You’ve been entrusted with a super-secret mission. Our mission’s code name is: Operation “Titanic” and the success of D-Day depends on it...
Part of the Family Mission series created during the UK lockdown in Spring 2020. CBBC Presenter Ben Shires delivers your mission briefing.
[Onscreen text] Family Mission: Parachute Jump
Preparations for D-Day
Codename: “Operation Titanic”
Greetings recruits! It's Colonel Shires here and you have been entrusted with a super-secret mission. The mission’s name is Operation Titanic and quite simply the success of D-Day depends on it. You're charged with deceiving the enemy and tricking them into believing that D-Day will take place in a completely different location.

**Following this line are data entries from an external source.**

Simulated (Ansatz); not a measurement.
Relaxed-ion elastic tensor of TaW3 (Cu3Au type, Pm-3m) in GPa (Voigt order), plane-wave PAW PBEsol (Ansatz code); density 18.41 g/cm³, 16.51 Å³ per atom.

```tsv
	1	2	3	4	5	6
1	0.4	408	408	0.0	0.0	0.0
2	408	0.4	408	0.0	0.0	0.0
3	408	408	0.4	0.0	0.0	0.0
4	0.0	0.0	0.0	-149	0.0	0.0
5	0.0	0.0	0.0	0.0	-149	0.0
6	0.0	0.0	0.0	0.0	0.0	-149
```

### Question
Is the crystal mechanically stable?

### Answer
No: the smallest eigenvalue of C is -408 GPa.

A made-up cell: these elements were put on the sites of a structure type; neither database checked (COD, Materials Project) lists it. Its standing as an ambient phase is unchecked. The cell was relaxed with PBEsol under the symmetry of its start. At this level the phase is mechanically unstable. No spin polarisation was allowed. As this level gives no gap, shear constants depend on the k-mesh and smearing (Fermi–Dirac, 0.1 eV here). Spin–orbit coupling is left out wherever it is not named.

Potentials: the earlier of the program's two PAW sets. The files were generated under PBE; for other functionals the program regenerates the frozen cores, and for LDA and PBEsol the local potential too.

But how will we do that I hear you ask? Well, it's quite simple. We use fake tanks and fake parachutes! Yes, your mission is to create these dummy parachutes for the RAF drop that's taking place tonight. Time is very much of the essence. Sorry, what was that? D-Day took place 76 years ago... Really? Oh well... there you have it.
Okay so I may have got the wrong year, but fake tanks and parachutes really were used as a trick to deceive the occupying German army in June 1944. The mission was called Operation Titanic and it involved dropping around 500 dummy parachutes in different locations around France to deceive the occupying forces and to disguise the real D-Day landing drop zone in Normandy.
We need you to put this trick to the test in this week's IWM Family Mission. All you need is a bin bag, some stray scissors, Sellotape, a pen, a ruler and something like this a little toy – preferably with a quiff. The lovely folk at the Imperial War Museum have put all the instructions up on the website – just follow the link in this post. Good luck paratroopers! I've got a good feeling about this mission. Right, now it's time to go give it a test. Chocks away!
Now that Colonel Shires has relayed your Family Mission brief, you’ll find everything you need below, including your instructions to create your parachute dummy in order to bamboozle the enemy and contribute to the success of D-Day.
What you’ll need:
- A bin bag
- A pen
- A ruler
- A small plastic toy (i.e. an action figure or barbie)
1. Decide how big you want your parachute to be. Do you think that a Big, Medium or Small parachute will work the best for your chosen toy?
You’ll need to consider:
- The size and weight of your toy
- The height you’ll be dropping from
- The heavier your toy, or the higher up your toy will be parachuting, the bigger your parachute silk might need to be.
2. Draw out your parachute onto the bin bag using the following measurements based on your decision:
- Big – a square with all sides measuring 30cm.
- Medium – a square with all sides measuring 20cm
- Small- a square with all sides measuring 10cm
3. Cut out the square that you have drawn. This is now your parachute silk.
4. Cut 4 pieces of string each measuring 15cm.
5. Place one end of string on each corner of the parachute silk, and Sellotape down.
6. Bring all of the remaining 4 ends of string that aren’t attached the parachute silk together and wrap some Sellotape around the bottom.
7. Sellotape the end to your toy.
8. Now it’s ready for testing. Go top of your stairs, or climb on top of your bed or sofa and see if your parachute works by dropping it from a height.
Warning! Every paratrooper is responsible for making sure every other one is safe before a jump so ask an adult to help you.
Did you make the right decision?
Make another parachute in one of the other sizes to test if you made the right call on the first size parachute silk you chose.
Can you land on your target location?
Draw a target on a piece of paper and place it in your drop zone to see if you can get your toy to land on a marked location.
How long can your parachute stay in the air?
Grab a timer and time how long your parachute can stay in the air from the point that you let go
Did parachuting dummies really play a part in D-Day?
On the night of 5-6 June 1944, as part of Operation ‘Titanic’, the RAF dropped about 500 dummy parachutists over France, in places other than the real D-Day landing location in Normandy. The plan was to trick the occupying German defenders into believing that a large force had landed, drawing their troops away from the Normandy beaches.
They weren’t the only dummies!
Big inflatable dummy tanks like this one were also used to trick the German Army into thinking the Allies had more tanks than they actually did and they helped to disguise the true plans for the invasion of France, known as D-Day. The Allied deception strategy for D-Day was one of the most successful ever conceived and helped achieve the key element of surprise.